BRIEF DESCRIPTION OF THE DRAWINGS
[0058] The above and other objects, features and advantages of the
present invention will become more apparent from the following
description of the presently preferred exemplary embodiments of the
invention taken in conjunction with the accompanying drawings, in
which:
[0059] FIG. 1 is a perspective view of a fluid ejection apparatus
according to the present invention;
[0060] FIG. 2 is a side cross-section view showing a medium
pressing roller before a discharge frame rotates;
[0061] FIG. 3 is a side cross-section view showing that the medium
pressing roller suppresses floating of the rear end of a recording
medium downwardly by rotating the discharge frame;
[0062] FIG. 4, which corresponds to FIG. 2, is a side cross-section
view showing a rotation conveying mechanism before the discharge
frame rotates;
[0063] FIG. 5, which corresponds to FIG. 3, is a side cross-section
view showing the rotation conveying mechanism after the discharge
frame rotates;
[0064] FIG. 6 is a side cross-section view showing a first mode or
an A mode before a first rotating member and a second rotating
member rotate;
[0065] FIG. 7 is a side cross-section view showing a second mode or
a B mode after the first rotating member and the second rotating
member rotate;
[0066] FIG. 8 is an enlarged perspective view of a locking
mechanism unit according to the first mode or the A mode;
[0067] FIG. 9 is an enlarged perspective view of the locking
mechanism unit according to the second mode or the B mode;
[0068] FIG. 10 is an enlarged perspective view excepting a link
lever holder from FIG. 8;
[0069] FIG. 11 is a perspective view of a main frame;
[0070] FIG. 12 is a perspective view of the main frame;
[0071] FIG. 13 is a perspective view of a first guiding member;
[0072] FIG. 14 is a perspective view of a unit including a second
guiding member and the discharge frame;
[0073] FIG. 15 is a perspective view of the unit including the
second guiding member and the discharge frame;
[0074] FIG. 16 is a disassembled perspective view of the unit
including the second guiding member and the discharge frame;
[0075] FIG. 17 is a partly enlarged view of the unit including the
second guiding member and the discharge frame;
[0076] FIG. 18 is a perspective view of an engaging unit of an
operation lever and the first guiding member; and
[0077] FIGS. 19A and 19B area cross-section view and a plane view
of an ink waste hole;
DETAILED DESCRIPTION OF THE INVENTION
[0078] Hereinafter, embodiments of the present invention will be
described with reference to the drawings. FIG. 1 is a perspective
view of a fluid ejection apparatus according to the present
invention. FIG. 2 is a side cross-section view showing a medium
pressing roller before rotation of a driven discharge roller
supporting frame (hereinafter, referred to "discharge frame"). FIG.

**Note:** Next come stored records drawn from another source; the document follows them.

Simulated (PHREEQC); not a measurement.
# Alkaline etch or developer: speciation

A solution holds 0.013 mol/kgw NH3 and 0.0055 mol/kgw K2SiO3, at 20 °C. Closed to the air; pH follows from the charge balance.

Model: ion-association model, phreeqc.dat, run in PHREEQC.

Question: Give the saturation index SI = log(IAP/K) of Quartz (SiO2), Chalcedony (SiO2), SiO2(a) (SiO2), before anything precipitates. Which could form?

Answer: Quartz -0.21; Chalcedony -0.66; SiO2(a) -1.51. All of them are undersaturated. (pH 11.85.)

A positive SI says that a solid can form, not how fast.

3 is a side cross-section view showing that the medium pressing
roller suppresses floating of the rear end of a recording medium
downwardly by rotating the discharge frame. FIG. 4, which
corresponds to FIG. 2, is a side cross-section view showing a state
of a rotation conveying mechanism by operating an operation lever
before the discharge frame rotates. FIG. 5, which corresponds to
FIG. 3, is a side cross-section view showing the rotation conveying
mechanism by operating the operation lever after the discharge
frame rotates.
[0079] FIG. 6 is a side cross-section view showing a first mode or
an A mode before a first rotating member and a second rotating
member rotate, wherein the first rotating member is provided
upstream of a medium guiding member, that is, upstream of a driving
send roller in FIG. 2. Similarly, FIG. 7 is a side cross-section
view showing a second mode or a B mode after the first rotating
member and the second rotating member rotate, wherein the rotation
axis of the first rotating member is provided at the end of the
medium guiding member on the upstream side, that is, upstream of
the shaft of the driving send roller in FIG. 3. FIG. 8, which
corresponds to FIG. 6, is an enlarged perspective view of a locking
mechanism unit according to the first mode or the A mode before the
first and second rotating members rotate. FIG. 9, which corresponds
to FIG. 7, is an enlarged perspective view of the locking mechanism
unit according to the second mode or the B mode after the first and
second rotating members rotate. FIG. 10 is an enlarged perspective
view excepting a link lever holder from FIG. 8. Although FIGS. 6
and 7 do not include the operation lever shown in FIGS. 4 and 5,
let them have the operation lever.
[0080] A recording apparatus 1 shown in FIG. 1, which is an example
of the fluid ejection apparatus, is a type of having a function of
a scanner in addition to a function of a printer. The recording
apparatus 1 includes an apparatus main body 3, a scanner unit 5 on
the top surface of the apparatus main body 3, and a feeding unit 7
in the rear of the scanner unit 5.
[0081] As described with regard to FIG. 2 as follows, the apparatus
main body performs mainly a function of ink-jet printer. In FIG. 1,
the member indicated by the reference numeral 9 shows a discharge
receiving unit. The discharge receiving unit 9 is used in a state
of rotating substantially 90.degree. to receive a recording medium
which is recorded when the apparatus 1 is used as a printer. An
operation lever 11 is on the left side of the top surface and
switches a scanning function using the scanner unit 5, a recording
function of the apparatus main body 3 and a function of recording a
scanned image.
[0082] The scanner unit 5 includes a cover 15 capable of opening
and closing by rotating upward about a rotation axis 13. Under the
cover 15A, a glass mounting surface (not shown) for mounting a
printed matter which is an object to be scanned is provided.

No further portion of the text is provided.